Singapore’s prime minister has warned that the haze engulfing the city-state could last for weeks, as air pollution soared to record levels.
The pollution standards index peaked at 371 on Thursday, breaking previous records and well above hazardous levels, before falling to about 300.
The haze is the result of forest fires started by farmers clearing land on the Indonesian island of Sumatra.
The issue has sparked accusations between the two neighbours.
Dr Vivian Balakrishnan, Singapore’s Environment and Water Resources Minister, wrote on his Facebook wall that he would demand “definitive action” from Jakarta.
“No country or corporation has the right to pollute the air at the expense of Singaporeans’ health and wellbeing,” he said.
However, Indonesian Minister for People’s Welfare Agung Laksono said that Singapore was “behaving like a child”.
“This is not what the Indonesian nation wants, it is because of nature,” he said.
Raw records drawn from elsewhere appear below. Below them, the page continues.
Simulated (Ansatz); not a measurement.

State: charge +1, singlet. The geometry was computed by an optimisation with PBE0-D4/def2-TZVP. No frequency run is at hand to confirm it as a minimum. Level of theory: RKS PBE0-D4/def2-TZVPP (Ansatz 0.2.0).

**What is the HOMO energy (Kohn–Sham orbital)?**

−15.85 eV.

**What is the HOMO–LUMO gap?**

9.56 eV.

Environment officials from the two nations have been holding an emergency meeting in Jakarta, to discuss the issue.
Since the haze arrived, Singapore’s buildings have been obscured by the polluted air and the smell of burnt wood has permeated the city-state.
A PSI reading above 200 indicates “very unhealthy” air, while a PSI score above 300 is “hazardous”. Readings are being posted on the website of the National Environment Agency.